Down the road, you find a bona fide lake (well, full of bona fide water) which, if you squint, seems like a mountain lake rather than an artificial body of water a few miles from the Ventura Freeway. Further along in the valley, there is the mother of all golf courses: It’s a golf course that won’t quit, and not for the fainthearted.
The brochure waxes poetic: “Here is a hidden valley as old as time, where nature and man’s careful plan combine to create an unparalleled haven for wildlife, mountain woodland and flowering plants.” It is also a haven for those who want a semblance of architectural purity and an almost generic sense of classicism on the block.
Once you’ve penetrated the looming gates of Sherwood Valley--the best security that money can buy--you enter a protected realm, which, if all goes according to plan, will one day be a stylistically homogenous affluent housing community.
No postmodernism will pass through these portals. No ironic architectural references filtering the past through the present will find a home here. It will be the kind of architecturally coherent aristocratic area you might find on the East Coast, where homes date from a century or more ago.

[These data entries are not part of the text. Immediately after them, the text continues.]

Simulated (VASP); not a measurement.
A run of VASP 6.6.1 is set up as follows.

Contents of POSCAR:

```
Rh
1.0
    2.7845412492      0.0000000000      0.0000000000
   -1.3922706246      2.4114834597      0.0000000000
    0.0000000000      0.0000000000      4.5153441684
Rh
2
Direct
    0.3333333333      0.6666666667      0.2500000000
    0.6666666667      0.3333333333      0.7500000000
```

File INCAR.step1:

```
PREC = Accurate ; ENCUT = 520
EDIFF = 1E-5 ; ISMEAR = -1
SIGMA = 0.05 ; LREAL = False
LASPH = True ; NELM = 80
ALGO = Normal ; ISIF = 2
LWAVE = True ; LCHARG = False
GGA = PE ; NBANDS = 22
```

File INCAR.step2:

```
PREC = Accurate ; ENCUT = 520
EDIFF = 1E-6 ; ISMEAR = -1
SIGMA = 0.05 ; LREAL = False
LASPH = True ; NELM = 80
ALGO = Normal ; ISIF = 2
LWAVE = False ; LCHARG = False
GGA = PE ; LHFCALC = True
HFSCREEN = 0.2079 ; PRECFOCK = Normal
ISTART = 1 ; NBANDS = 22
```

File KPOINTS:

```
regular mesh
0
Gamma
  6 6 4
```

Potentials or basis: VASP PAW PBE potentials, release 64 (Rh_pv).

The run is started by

Here in Southern California, a century is a very long time ago. Antiquity is a luxury--and an illusion--that only money can buy.
This area’s legacy of elaborate artifice began long ago. The artificial Lake Sherwood, tucked discreetly into the valley outside Westlake, was so named after the 1922 version of “Robin Hood.” Douglas Fairbanks Sr. tooled around the area in tights here.
Subsequently, the lake dried up, only to be brought back to life in the mid 1980s, as developer-visionary and Forbes 400 regular David Murdock began forging his plans for Sherwood Valley. He recognized the potential for this prime chunk of real estate nestled in the Santa Monica mountains.
Unlike many other new developments cropping up in Ventura County and bearing the unmistakable mark of new vegetation, Sherwood Valley looks like a comfortable fixture. In part, the illusion was achieved through Murdock’s $6-million project to transplant ancient, stately oak trees.
In more ways than one, Sherwood Valley is in a carefully constructed time warp. Sales representative Diane Wilson commented: “It’s very different from what you usually find in Southern California. We want a timeless look, so that when someone comes back to visit in 200 years, they won’t be able to tell when the houses were built.”
So much for living in real space, real time. The Sherwood Valley development is intent on preserving a sense of arrested time, relying on all-American archetypes of what a mansion is and should look like.
In Sherwood Valley, too, golf is on the brain. Cheeky “Golf Cart Crossing” signs dot the winding roads.
Now two years old, the behemoth Sherwood Country Club is an undeniably impressive Georgian Colonial structure--”a Southern California sanctuary for the elite”--that spreads its brick-lined wings amid the green space. A $150,000 initiation fee will buy you a cup of coffee here.
Ronald Reagan, like George Bush, is an honorary member of the club, and reportedly once gazed longingly at the structure from the green, saying “that is the most elegant, beautiful, classy clubhouse of any country club I have ever seen.”
The golf course was designed by Jack Nicklaus; it is a wonder in itself, regardless of your interest in golf. In the arid, increasingly claustrophobic terrain of Southern California, we take great lawns--and their residues of repose--wherever we can find them. Golf courses and cemeteries never looked so good.
On this property, the huge, sprawling expanse of green winds its way through waterfalls and waterways and abuts several of the lot sites. The development’s prize lots enjoy the illusion of rolling green hills in their back yard, at least until the golf balls land in the hibachi.
At this formative stage in the development’s history, the most startling and surreal sight on the property is the succession of model houses. Where else can you see this many shining paradigms of affluent domiciles, all in a row? It’s a Mansion Mart.
Fastidiously rendered in several basic styles--Georgian Colonial, French Manor, English Manor and Greek Revival--the models are designed to offer potential residents here architectural archetypes from which to choose.
Clients are free to employ the development’s official architects or to use architects of their own. However, strict architectural review standards ensure that incoming architects adhere to established criteria. Traditionalism is the order of the property.
Recently, representative Sally Bellerue gave a reporter a tour inside a few of the homes, through room after finely decorated room. She’ll be doing more of same when Sherwood Valley holds an open house Oct. 3 and 4.
Spiral staircases abound. Faux marble, romantically dark libraries, expansive kitchens, abundant wood paneling, an English herringbone floor here, a subtle stained-glass window there . . . these are the touches confirming that you’re not in suburbia anymore. Tall windows look out onto elegant pools, gazebos, and, of course, the green hills that Jack Nicklaus built.
“I always marvel at how they made a home out of this house,” Bellerue commented in the midst of the Georgian Colonial model. With its dormer windows perched atop the house and green shutters on the sash windows against a stolid brick facade, the Georgian house oozes an American dream-house aura.
Then again, Sherwood Valley is something out of a dream. It’s a dream that many people have, about a safe haven where the architecture makes perfect sense, where stylistic gallantry is not dead, and golf is only a heartbeat away.